Biggest CPU for the Bad System (opens in new tab)

(old.reddit.com)

50 pointsopentokix2y ago32 comments

32 comments

23 comments · 8 top-level

h2odragon2y ago· 6 in thread

https://old.reddit.com/r/sysadmin/comments/1cqn3qa/whats_the...

> The whole thing is about 10k APIs that all share the same cluster of 10 databases on the backend, which was never designed to scale like this. This company did 500 million revenue 2010 and now 15 billion this year, all running on this fking sql back end. They have a team of 500 devs writing for these apps, the complexity is unbelievable. No one knows how to untangle it and scale out to micro services.

shermantanktop2y ago

Unfortunately the word “microservices” on HN brings out some low-quality discourse. Maybe this time will be different?

pixl972y ago

For this particular instance and company, no. Not because microservices can't work, but instead because of the coordination required between services/api/database that doesn't appear to exist at all in this company.

This said, depending on your application and how it's split up quite often there are easy wins. An example I've seen is a company that had a huge batch reporting jobs for reporting at fixed intervals. Hammered the hell of out production, so was moved to pull data from a read only replica.

rbanffy2y ago

It really depends on what they are doing. At this stage, I'd suspect it needs some major rearchitecture, but they accumulated so much tech debt it's difficult to say what next steps could be. As was pointed out by others, starting by introducing some strong governance practices would be a good start.

1 more reply

hot_gril2y ago

The important thing in these convos is to be clear each time what you mean by "microservices," because there isn't a solid definition for that. I've seen too many debates at work over whether we should use microservices, where both sides already agree on the actual design.

mamcx2y ago

Adding micro-services is the way to make the company bankrupt.

"micro-services" is the worst solution to ANY problem. Is not a solution, only another way to write a problematic app.

The problem here is complexity and "micro-services" is the MOST efficient way to add complexity.

And the real problem here is complexity X scalability, which requires simplicity and tunning, stuff that "micro-services" IS NOT mean to solve.

---

I work in the enterprise space, and you bet you can cut 70%* (every time you find stuff like this) of the code and stay single-master-DB even for some very large companies if you have a half-decent architecture.

p.d: Do note that cut code does not mean the app will end with just 30%, is just that 70% is trash to be redone.

hot_gril2y ago

Are you saying that every company up to a certain size should have a single master DB?

ktpsns2y ago· 4 in thread

It's hard to believe for me how you would not start buying own hardware at this scale. In particular when the hyperscalers (at first glance) don't have anything to provide to match the needs.

rbanffy2y ago

The biggest x86 machine I found tops out at 960 cores, but I'm not sure what exactly they need, if having more cores would solve their problems or would only make some other pipe burst.

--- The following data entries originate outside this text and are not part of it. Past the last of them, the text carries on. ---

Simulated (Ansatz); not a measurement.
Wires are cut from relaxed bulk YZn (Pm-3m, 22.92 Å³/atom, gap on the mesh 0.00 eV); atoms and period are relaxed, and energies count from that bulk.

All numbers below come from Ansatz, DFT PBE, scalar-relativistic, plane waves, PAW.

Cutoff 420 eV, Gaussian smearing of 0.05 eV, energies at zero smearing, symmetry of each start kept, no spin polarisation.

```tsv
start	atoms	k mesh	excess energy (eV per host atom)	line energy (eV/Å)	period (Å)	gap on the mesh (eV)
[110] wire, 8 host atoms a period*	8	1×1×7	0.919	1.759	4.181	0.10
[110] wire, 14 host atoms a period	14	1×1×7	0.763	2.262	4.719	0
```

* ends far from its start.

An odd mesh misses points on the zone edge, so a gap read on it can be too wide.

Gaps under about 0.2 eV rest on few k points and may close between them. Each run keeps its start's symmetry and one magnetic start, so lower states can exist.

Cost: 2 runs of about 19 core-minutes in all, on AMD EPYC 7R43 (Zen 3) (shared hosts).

To figure that out, we'd need to look deep into what's happening in the machine, down to counting cache misses, memory bandwidth usage (per channel), QPI link usage (because NUMA), and, maybe, even go down to the usage stats of the CPU execution units.

When they mention a lot of what was stored procedures has been moved to external web services, I get concerned they replaced memory and CPU occupancy with it waiting for network IO.

cjbgkagh2y ago

I would hazard a guess that they're not really CPU bound.

Assuming the poster Aussiepete80 is Australian I should point out that the much higher salaries in the US and the favorable E3 visa has largely brain drained Australia of their best and brightest. This guys army (dozens) of DBAs is likely the residual.

1 more reply

bee_rider2y ago

If they need really 1600 cores, perhaps they should be looking at a cluster with an Infiniband connection? Infiniband isn’t cheap but they have to beat nearly a million dollars per month which gives them a lot of headroom.

1 more reply

hot_gril2y ago

It might have uptime requirements that they can't provide on their own.

rbanffy2y ago· 3 in thread

It's hard to give significant advice with this little information - how much time the CPUs spend waiting for the memory, how many cache misses are happening, how many core execution units are doing something at any given time, etc.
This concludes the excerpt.